For the past week I’ve been having connectivity issues multiple times a day with M3 MBP on WiFi. 3-4 times a day my Mac decides it doesn’t have an internet connection even though it’s connected to WiFi.
Don’t think it’s the router - no other device in the house loses an internet connection my MBP does
DHCP Lease - I.E. the IP address of my Mac being assigned to something else. This morning it happened twice in one hour since DHCP leases are never that short
Reboot my MBP - I have twice in the past few days
Location - I’ve had happen in my office and in the kitchen. Neither is more 20ft from the router
Or a microwave oven, a notorious source of wifi interference. Did a family member heat up a cup of coffee when you experienced the problem? Another possibility would be a USB 3.0-connected device such as a portable HDD or SSD connected to your MBP.

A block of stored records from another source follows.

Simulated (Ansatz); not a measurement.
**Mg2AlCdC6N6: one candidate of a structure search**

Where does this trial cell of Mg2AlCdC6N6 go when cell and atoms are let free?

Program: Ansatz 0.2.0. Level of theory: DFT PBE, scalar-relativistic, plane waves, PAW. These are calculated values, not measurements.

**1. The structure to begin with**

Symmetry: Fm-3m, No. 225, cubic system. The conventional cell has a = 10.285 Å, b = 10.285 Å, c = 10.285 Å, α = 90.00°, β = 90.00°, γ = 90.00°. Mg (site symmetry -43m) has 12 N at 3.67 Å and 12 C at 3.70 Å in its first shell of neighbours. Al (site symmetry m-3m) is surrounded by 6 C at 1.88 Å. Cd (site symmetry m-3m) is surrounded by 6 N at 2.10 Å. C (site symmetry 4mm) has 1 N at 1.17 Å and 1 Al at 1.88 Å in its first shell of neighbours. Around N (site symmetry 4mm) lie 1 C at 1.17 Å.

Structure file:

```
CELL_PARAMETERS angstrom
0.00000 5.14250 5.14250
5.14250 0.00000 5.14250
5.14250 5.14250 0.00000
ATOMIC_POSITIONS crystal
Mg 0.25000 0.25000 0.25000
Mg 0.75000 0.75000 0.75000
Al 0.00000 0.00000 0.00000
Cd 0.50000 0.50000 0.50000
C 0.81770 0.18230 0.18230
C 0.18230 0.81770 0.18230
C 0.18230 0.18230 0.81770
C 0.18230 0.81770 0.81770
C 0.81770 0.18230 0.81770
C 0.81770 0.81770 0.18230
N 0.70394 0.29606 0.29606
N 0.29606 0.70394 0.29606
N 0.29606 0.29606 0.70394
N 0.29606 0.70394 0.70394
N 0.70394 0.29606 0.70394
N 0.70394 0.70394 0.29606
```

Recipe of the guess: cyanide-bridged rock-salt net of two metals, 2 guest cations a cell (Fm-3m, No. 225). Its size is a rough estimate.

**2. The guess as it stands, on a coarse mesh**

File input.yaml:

@shandy wow every knob, dial and switch under the sun. Cool. I could spend weeks lost inside this maze.
@Arthur Thanks USB devices connected - at my desk a OWC Thunderbolt dock and from it my monitor. However, I’ve had this problem away from desk as well.
@jec0047 Thanks - just to muddy issues further, I hardwired my computer this morning with an ethernet cable and then had another outage in the early afternoon.
Running zoom all day to facilitate a workshop was a good way of surfacing this strange strange issue.
If you have multiple active connections, your computer tries the one at the top of the list first, then tries the others in descending order.
So it is possible, albeit unlikely, that your Mac could be accessing the wifi network. You can eliminate that possibility by turning the wifi off. It certainly couldn’t hurt.
@MacExpert My MBP is on wireless 99% of the time. I dragged an ethernet cable around the house on Monday to see if a wired connection would fix. No such luck. The problem is definitely happens on wireless, it also happened once when wired. Since the cable is draped over two floors I can’t afford to leave it around the house for days on end.
What I was looking for was whether your gateway or router logs network events. Unfortunately documentation for that device seems pretty scarce. Also unfortunately, complaints of wifi drop-outs seem to be rather common with that device.
If you can locate a logging function on the gateway you might find something to point you in the right direction. Otherwise a tech support call/visit may be in your future.
How about 0.5 – Bell (the ISP) has no idea what the problem is. So they’re dispatching a new modem in an attempt to avoid dealing with the problem. As to the upgrade, I honestly can’t figure how I will even notice the difference.
If the new modem is better - I win. If not I will hit the log files again.
When I saw the pppo:TR69, that’s clearly on their side,
SO, yes replace the modem (so they can successfully run TR-069 stuff), and when You said “you won an
upgraded connection…” I thought that they had maxed you out as compensation for their errors
this happened to me with a similar incident, and my speed was upgraded at no charge and I wondered if it was an industry thing?